My friend Roland Bouman made an interesting blog post regarding the performance of a bit of JavaScript for Kettle that he saw on a different blog.
Given the large amounts of data that I am shoving through Kettle every day, I tend to be extremely concerned about performance. Even a small inefficiency can lead to dramatic slowdowns. Hence, when I saw his post, I got to thinking about how I would approach the problem if it were within the realm of the large data sets I work with and hence required extreme optimization.
I didn't have a lot of spare time to dedicate to this experiment, so I opted for a screen-cast instead of a nicely formatted blog post. That said, I think there is a certain benefit in being able to see the work flow of someone who is very comfortable with Kettle.
The screen-cast is currently in Apple QuickTime format. Bleh. I need to get a new Ogg Theora transcoder because the one that I tried to use last time is not happy with me and I didn't have time to fiddle with it.
So, if you use Kettle and are interested in these things, here is the screen-cast. Be warned it is 30 minutes long and probably not extremely exciting to anyone outside of the ETL field.
Kettle string transformation optimization walk-through
If you are familiar with developing plug-ins for Kettle and you'd like to take a look at the User Defined Java Class plug-in I demonstrated at the end of the screen-cast, you can pick it up from the Pentaho SVN plugins repository. Just wear gloves because it has rough edges.
User Defined Java Class plug-in
- Performance of Rhino JS engine and Janino library in Kettle
tired
2009-11-17 09:50 am (UTC)
Love the video - it's great! You pull a few wicked tricks there, and I am planning to add those to my repetoire. I might re-blog it over the weekend, in order to compare with the things I have already.

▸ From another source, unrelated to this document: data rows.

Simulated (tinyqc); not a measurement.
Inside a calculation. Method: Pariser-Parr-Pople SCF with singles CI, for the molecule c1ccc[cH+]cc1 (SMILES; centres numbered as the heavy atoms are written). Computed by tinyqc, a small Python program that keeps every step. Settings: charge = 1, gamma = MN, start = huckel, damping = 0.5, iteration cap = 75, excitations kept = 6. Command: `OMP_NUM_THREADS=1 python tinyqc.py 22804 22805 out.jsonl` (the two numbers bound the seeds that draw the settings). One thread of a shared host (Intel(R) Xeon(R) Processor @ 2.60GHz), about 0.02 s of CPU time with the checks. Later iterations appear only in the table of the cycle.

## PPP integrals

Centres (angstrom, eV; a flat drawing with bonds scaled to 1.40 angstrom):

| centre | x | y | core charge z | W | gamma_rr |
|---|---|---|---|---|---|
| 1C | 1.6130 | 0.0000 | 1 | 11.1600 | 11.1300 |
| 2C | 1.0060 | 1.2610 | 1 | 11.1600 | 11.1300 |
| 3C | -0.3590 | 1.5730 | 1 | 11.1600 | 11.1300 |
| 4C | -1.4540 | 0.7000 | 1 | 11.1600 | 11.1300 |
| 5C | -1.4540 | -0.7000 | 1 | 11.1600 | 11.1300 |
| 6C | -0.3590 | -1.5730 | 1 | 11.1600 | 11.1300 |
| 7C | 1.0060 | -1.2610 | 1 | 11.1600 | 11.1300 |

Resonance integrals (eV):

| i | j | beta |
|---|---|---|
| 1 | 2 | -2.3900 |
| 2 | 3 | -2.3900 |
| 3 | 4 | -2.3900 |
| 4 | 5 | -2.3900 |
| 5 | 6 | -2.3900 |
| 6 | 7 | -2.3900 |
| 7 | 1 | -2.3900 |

One thing about the video: in the end you mention a 100 x performance increase. But it looked to me you were up from about 50,000 r/s to 500,000 r/s, which i would call a 10x increase. Am I missing something?
2009-11-17 05:07 pm (UTC)
This is interesting
(Anonymous)
2009-11-18 03:43 pm (UTC)
Well I started with Kettle and pentaho BI recently...did a few experiments with Spoon and kitchen..few demos..As advised by you I did download the Jira solution and I am still facing issues with it (Software-quality) but I am sure going through your blogs and other knowledgeable blogs will make my life easier... I liked the screencast...hopefully u will keep posting more.. :)